FIG. 6 is a diagram for illustrating the antenna efficiency of the antenna element 11 fed from the second feeding point 122 according to the first embodiment of the invention. When the second switch 132 is closed and the first switch 131 is open, the antenna efficiency curve 61 represents the antenna efficiency of the antenna element 11 operating in the GSM1800/1900/UMTS/LTE2300/2500 bands. As shown in FIG. 6, the antenna efficiency of the antenna element 11 is approximately from 55% to 70% (return losses included) in the GSM1800/1900/UMTS/LTE2300/2500 bands, and meets many application requirements.

FIG. 7 is a diagram for illustrating a communication device 700 according to a second embodiment of the invention. In the second embodiment, a metal element 72 of an antenna element 71 has a smoothly-bent structure and substantially has an inverted C-shape. Other features of the communication device 700 of the second embodiment are similar to those of the communication device 100 of the first embodiment. Accordingly, the two embodiments can achieve similar performances.

FIG. 8 is a diagram for illustrating a communication device 800 according to a third embodiment of the invention. In the third embodiment, an antenna element 81 has a first feeding point 821, a second feeding point 822, and a third feeding point 823. The first feeding point 821 and the second feeding point 822 are away from each other, and are respectively substantially positioned at a first end and a second end of a metal element 82 of the antenna element 81. The third feeding point 823 is positioned between the first feeding point 821 and the second feeding point 822. In some embodiments, the metal element 82 substantially has an inverted E-shape. The third feeding point 823 of the antenna element 81 is coupled through a third switch 833 and a third matching circuit 843 to a communication module 85. In some embodiments, the third switch 833 is implemented with a PIN diode. The third matching circuit 843 provides a third impedance value. The third impedance value may be different from a first impedance value of a first matching circuit 841 and from a second impedance value of a second matching circuit 842. In some embodiments, the third matching circuit 843 comprises one or more inductors and capacitors, such as chip inductors and chip capacitors. When a first switch 831 and a second switch 832 are both open and the third switch 833 is closed, the antenna element 81 is fed from the third feeding point 823 and operates in a third band. Other features of the communication device 800 of the third embodiment are similar to those of the communication device 100 of the first embodiment. Accordingly, the two embodiments can achieve similar performances.

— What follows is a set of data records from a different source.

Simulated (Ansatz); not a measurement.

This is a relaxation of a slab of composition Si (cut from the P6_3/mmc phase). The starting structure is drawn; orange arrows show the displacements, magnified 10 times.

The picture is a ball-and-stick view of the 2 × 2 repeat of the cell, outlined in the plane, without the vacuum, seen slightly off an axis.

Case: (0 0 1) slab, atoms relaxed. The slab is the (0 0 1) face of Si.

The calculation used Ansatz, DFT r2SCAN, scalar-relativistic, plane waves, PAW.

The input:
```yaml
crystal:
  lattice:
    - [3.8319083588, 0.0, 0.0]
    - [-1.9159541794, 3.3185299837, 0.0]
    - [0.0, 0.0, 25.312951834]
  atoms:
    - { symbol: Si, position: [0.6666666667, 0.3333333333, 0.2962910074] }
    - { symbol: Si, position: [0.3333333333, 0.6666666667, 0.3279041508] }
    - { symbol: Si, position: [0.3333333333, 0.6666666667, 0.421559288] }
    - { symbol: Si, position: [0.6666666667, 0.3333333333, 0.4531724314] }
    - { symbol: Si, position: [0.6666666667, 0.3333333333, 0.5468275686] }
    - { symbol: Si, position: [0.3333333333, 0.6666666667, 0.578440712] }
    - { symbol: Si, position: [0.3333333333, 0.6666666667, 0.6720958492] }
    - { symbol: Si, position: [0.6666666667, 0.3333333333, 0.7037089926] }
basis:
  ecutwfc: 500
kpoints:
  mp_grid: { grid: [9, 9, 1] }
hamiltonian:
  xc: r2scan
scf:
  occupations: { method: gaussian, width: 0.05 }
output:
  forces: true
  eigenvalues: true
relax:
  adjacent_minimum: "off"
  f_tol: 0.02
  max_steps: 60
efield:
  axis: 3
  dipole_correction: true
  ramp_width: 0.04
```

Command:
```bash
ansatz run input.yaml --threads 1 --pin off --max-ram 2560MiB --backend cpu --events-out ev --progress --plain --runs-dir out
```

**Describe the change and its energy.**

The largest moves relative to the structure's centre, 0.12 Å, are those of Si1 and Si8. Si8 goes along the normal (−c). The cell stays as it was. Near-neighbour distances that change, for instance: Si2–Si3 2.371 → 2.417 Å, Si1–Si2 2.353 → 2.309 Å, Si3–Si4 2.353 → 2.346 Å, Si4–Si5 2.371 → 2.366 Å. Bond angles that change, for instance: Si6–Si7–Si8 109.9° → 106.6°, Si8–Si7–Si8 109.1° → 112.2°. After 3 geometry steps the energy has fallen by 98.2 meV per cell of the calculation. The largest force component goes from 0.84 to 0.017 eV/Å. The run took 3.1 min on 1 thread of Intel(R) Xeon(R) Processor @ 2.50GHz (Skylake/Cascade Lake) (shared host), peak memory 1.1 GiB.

FIG. 9 is a diagram for illustrating the return loss of the antenna element 81 fed from the third feeding point 823 according to the third embodiment of the invention. When the first switch 831 and the second switch 832 are both open and the third switch 833 is closed, the antenna element 81 is fed from the third feeding point 823 and operates in a third band 91. In some embodiments, the third band 91 is adjacent to the first band 31, or is substantially between the first band 31 and the second band 41. In some embodiments, the third band 91 is approximately from 704 MHz to 787 MHz. Accordingly, in comparison to the above embodiments, the communication device 800 covers more operating bands, such as an LTE700 band.

FIG. 10 is a diagram for illustrating antenna efficiency of the antenna element 81 fed from the third feeding point 823 according to the third embodiment of the invention. When the first switch 831 and the second switch 832 are both open and the third switch 833 is closed, the antenna efficiency curve 92 represents the antenna efficiency of the antenna element 81 operating in the LTE700 band. As shown in FIG. 10, the antenna efficiency of the antenna element 81 is approximately at least 44% (return losses included) in the LTE700 band, and meets many application requirements.

Note that the above element sizes, element shapes, and frequency ranges are not limitations of the invention. An antenna designer can adjust these setting values according to different requirements.

Use of ordinal terms such as “first”, “second”, “third”, etc., in the claims to modify a claim element does not by itself connote any priority, precedence, or order of one claim element over another or the temporal order in which acts of a method are performed, but are used merely as labels to distinguish one claim element having a certain name from another element having a same name (but for use of the ordinal term) to distinguish the claim elements.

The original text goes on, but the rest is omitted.